The following caption was taken from Eleuthera .com
Snorkeling and Spear fishing
My Tips for Snorkeling and Spearfishing
(This article about snorkeling was written by Andy (32), my nephew from Switzerland. He spent the summer months of 2010 spearfishing and shark watching in Eleuthera.)
Andy: Exploring the underwater world has always been a big passion of mine. I enjoyed it especially in the clear and species-rich waters of Eleuthera.
I spent countless hours snorkeling the magnificent Atlantic side reefs during my five Summer months in 2010. And I was amazed by the beauty every time I went out to explore the underwater world.
Oh, here is a shot I took of the beauty who accompanied me on my various Eleutheran adventure tours.
Swimming by myself below the water surface always made me forget everything especially time. Often I swam the quarter mile (400 meters) from Hut Pointe beach to the outer reef. This area is on the upper left of the photo below, near the Sky Beach Club resort.
The outer reef runs along the greater parts of Eleuthera’s Atlantic side, pictured below.
Notice on the aerial photo the long, white line that extends to the left and right of the words Atlantic side of Eleuthera. That’s the outer reef.
Great Reef & Interesting Coral
Most of the reef is intact. Wonderful! Sometimes the coral is shaped like castles, and the variety of coral and fish is stunning.
I also found numerous dive troughs and fascinating caves.
Here is the strange-looking spotted trunk fish
I’m not saying that the area between the beach and the outer reef is boring, not at all. You will find many beautiful snorkeling spots close to the beach. Watch out for dark blue areas in the water. They are full of coral and sea life.
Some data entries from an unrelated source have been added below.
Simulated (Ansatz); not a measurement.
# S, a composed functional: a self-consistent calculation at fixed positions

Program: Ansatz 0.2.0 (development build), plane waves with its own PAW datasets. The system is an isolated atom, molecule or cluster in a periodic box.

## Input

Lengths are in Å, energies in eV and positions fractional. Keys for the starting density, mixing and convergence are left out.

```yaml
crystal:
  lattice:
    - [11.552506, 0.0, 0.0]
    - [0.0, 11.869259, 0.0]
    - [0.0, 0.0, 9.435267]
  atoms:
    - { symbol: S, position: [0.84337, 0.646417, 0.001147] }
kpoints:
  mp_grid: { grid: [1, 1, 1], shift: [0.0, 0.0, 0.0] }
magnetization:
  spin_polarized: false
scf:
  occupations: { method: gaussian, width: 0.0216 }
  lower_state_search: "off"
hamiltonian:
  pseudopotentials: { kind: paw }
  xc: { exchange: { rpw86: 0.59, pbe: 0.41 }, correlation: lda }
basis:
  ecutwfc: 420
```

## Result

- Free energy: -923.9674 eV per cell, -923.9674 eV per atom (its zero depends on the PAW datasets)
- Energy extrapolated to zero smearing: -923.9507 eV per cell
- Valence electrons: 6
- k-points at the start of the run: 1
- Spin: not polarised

Sometimes coral reaches up almost to the water surface. Therefore you can snorkel in depths of just 2 feet. Feels like flying over a countryside.
Here’s a good example of snorkeling in shallow water. Jolana is literally floating over the “vegetable garden”.
Be careful though not to touch coral with either your fins or hands. Why?…
- Coral is fragile and breaks easily.
- Coral protects itself with a substance that will burn your skin just as jelly fish does.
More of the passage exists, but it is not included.